# Value score

The Value Score is a measure designed to help investors determine how undervalued a company is compared to its intrinsic value. Intrinsic value is an estimate of the true worth of a company, based on an analysis of its fundamentals, including cash flows, growth prospects, and risk factors. Essentially, the Value Score helps investors identify stocks that are trading below their intrinsic value, indicating a potentially good investment opportunity.

## How is the Value Score calculated?

stocktrader.studio calculates the Value Score using a discounted cash flow (DCF) model. This model projects a company’s future cash flows and then discounts them back to their present value using a discount rate that reflects the risk of those cash flows. The parameters for this calculation, such as the discount rate and growth rates, are chosen by Charlie, our integrated AI assistant. Charlie tailors these parameters on a case-by-case basis, taking into account the company’s industry, historical performance, and future growth prospects.

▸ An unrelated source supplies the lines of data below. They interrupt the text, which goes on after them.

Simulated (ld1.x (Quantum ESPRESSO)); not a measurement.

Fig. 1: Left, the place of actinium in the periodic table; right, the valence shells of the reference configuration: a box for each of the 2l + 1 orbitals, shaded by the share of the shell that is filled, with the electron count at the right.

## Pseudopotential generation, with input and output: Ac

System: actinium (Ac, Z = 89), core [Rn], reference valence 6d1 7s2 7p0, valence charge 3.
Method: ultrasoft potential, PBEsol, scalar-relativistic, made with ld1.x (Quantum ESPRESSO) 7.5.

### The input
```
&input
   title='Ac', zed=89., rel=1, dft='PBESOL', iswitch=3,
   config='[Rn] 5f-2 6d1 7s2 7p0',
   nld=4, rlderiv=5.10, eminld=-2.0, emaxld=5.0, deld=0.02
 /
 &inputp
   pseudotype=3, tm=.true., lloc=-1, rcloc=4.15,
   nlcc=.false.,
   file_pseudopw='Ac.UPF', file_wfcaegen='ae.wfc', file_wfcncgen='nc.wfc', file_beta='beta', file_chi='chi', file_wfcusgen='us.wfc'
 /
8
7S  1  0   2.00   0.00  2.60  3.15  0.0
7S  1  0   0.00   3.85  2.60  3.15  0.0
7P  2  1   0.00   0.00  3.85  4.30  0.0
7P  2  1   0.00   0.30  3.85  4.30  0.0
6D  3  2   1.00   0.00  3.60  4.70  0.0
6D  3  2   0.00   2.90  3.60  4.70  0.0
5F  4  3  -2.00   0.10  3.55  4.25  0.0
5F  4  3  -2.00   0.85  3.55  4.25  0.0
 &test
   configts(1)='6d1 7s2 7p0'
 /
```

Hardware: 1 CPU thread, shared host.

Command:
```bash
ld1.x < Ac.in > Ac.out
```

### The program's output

## The formula for Value Score

The Value Score is derived through the following steps:

**Calculate the Intrinsic Value:**Using the DCF model with parameters set by Charlie.**Compare to Market Price:**We use the Enterprise Value as a reference, rather than the Market Cap. This is because the Enterprise Value is already adjusted for Net Debt, and taking debt into account gives a more accurate picture of the company’s value.**Determine the Discount:**Calculate the discount, which is the difference between the intrinsic value and the market price.**Rank the Discount:**Companies that are undervalued are assigned a value score greater than 50, while those that are overvalued are assigned a score less than 50.

## Why the Value Score matters

The Value Score is a powerful tool for investors looking to identify undervalued stocks. By focusing on companies with high Value Scores, investors can target stocks that are trading at a significant discount to their intrinsic value, potentially offering higher returns when the market corrects this undervaluation.